Hello, dear friends,
I hope you have been doing alright in this season. I turned the wall calendar from February to March and discovered that the artwork — from the wonderful Lisa Congdon — said “ONE DAY AT A TIME.” That sounds about right for March.
Yesterday I emailed a query to an agent for the first time in months and opened up the file for the book I’m working on. (It would be dusty if computer files could get dusty.) After skimming a few paragraphs, I could suddenly see what was wrong and how to fix it — a discouraging and thrilling discovery. Something had been shifting in all these seemingly stagnant months.
This is my reminder to you and myself that creation takes time, and incubating is a necessary step. Rest is required. Rest is its own critical stage.
What I hope my book will do is help readers with an illness cope better and feel less alone. There are not enough classic books that serve this purpose — books that can be a guide and a balm at 2 a.m.
So, in that spirit, here’s a short post today with a sample of that kind of practical help.

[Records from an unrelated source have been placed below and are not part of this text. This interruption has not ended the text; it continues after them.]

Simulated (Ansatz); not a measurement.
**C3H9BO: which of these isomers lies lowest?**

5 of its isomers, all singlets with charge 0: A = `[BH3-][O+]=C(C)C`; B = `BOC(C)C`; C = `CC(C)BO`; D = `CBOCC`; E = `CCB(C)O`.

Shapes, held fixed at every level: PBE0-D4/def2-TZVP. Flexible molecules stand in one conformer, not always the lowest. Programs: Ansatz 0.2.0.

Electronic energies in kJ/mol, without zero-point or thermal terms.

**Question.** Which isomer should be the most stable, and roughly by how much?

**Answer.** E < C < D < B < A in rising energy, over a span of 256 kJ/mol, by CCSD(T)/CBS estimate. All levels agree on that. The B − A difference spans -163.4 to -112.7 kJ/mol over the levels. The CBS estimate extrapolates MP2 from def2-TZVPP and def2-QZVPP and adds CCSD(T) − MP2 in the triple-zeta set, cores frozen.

How do you stop a spinning mind?
We all have worries, and some of us, some of the time, do better about helping keep those wild tigers tamed.
After all, spiraling thoughts can yank us into dark places.
If you’ve had an illness, or suspect one, that can be fertile terrority for scary thoughts.
Our brain is trying to do its job
The first thing to remember is that our human brains want to make sense of the world. Your brain’s No. 1 job is to make up a story.
Brains want to fill in the blanks. Leaving a major question empty, leaving something crucially important as an unknown, is not comfortable. Brains would rather fill in the blank with a made-up explanation than let it stay blank.
One a brain makes up a story, the brain is naturally suited to look for evidence to confirm this new belief.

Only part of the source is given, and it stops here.